В Москве в честь 75-летия Победы встретятся историки из России и Китая

Russian and Chinese historians will meet in Moscow on the eve of the 75th anniversary of the Victory. They will conduct a round table dedicated to the fight against militaristic Japan during World War II, as reported Sergey Naryshkin, Chairman of the Russian Historical Society and Director of the Foreign Intelligence Service of Russia, at the press conference at the Russia Today media center on Tuesday.

"On August 9, 1945, the Soviet Union joined the war against militaristic Japan shortly after the German surrender. The decisive action of the Red Army made a significant contribution to the Chinese fight for freedom. To the present day, our countries cherish the memory of that war. On the eve of the Victory Day, Moscow will host a high-level meeting of Russian and Chinese historians, who will have a round table discussion over the joint fight of the countries in the World War II," said Sergey Naryshkin.

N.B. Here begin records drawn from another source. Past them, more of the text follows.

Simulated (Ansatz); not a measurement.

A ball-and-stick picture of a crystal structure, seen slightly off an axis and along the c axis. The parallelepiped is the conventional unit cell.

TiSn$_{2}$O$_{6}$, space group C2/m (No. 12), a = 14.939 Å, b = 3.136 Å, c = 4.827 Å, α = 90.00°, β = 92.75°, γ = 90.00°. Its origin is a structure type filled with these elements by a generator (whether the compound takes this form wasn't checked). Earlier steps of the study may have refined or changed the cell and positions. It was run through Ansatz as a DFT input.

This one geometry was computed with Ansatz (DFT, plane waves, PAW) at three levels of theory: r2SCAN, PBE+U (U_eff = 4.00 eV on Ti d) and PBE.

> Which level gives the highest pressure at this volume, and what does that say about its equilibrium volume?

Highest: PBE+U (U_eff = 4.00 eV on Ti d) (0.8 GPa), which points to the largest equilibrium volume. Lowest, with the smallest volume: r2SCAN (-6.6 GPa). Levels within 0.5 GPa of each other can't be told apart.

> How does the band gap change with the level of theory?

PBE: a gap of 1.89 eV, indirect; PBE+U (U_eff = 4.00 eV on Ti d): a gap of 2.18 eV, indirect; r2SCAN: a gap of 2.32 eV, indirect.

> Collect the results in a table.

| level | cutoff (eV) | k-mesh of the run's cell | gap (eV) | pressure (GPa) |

He also added that Russian historians intend to conduct a conference with their Chinese colleagues on the margins of the Eastern Economic Forum.

On April 5, 1945, the Soviet Union denounced its treaty of neutrality with Japan and explained it by the hostile policy Japan had been pursuing since Germany attacked the Soviet Union. On August 8, 1945, the Union declared war on Japan in line with the Yalta and Potsdam Conferences outcomes. The goal was to eliminate the last center of World War II and help the Allies free the countries invaded by Japan.

On August 9, 1945, at 0.10 am, the Soviet Army crossed the border, and the Manchurian Strategic Offensive Operation was launched. Hostilities spanned a frontline stretching over 5,000 km. The Soviet troops attacked from the ground, the air, and the sea. The Union bombed Japanese military facilities in Harbin, Changchun, and Jilin, as well as areas of concentration of the Japanese army, message centers, and communications.

After August 20, the Soviet troops advanced into the heart of Manchuria, eliminating spots of isolated resistance. From August 18 to 27, the Soviet Union led airborne assault in Harbin, Mukden, Changchun, Jilin, Port Arthur, Dalniy, Pyongyang, Hamhung, and other cities. The Soviet Army freed Northeastern China and North Korea, South Sakhalin, and the Kurile Islands. With the Kwantung Army defeated and the military and economic base in Northeastern China and North Korea destroyed, Japan lost real power and the capability to continue the war.

World War II came to its complete end when Mamoru Shigemitsu, Japanese Minister of Foreign Affairs and representatives of the Emperor and the Tokyo Government, and Umedzu Yoshijiro, Chief of General Staff, signed the Japanese Instrument of Surrender on the deck of USS Missouri in Tokyo Bay on September 2, 1945, at 9.04 am Tokyo time.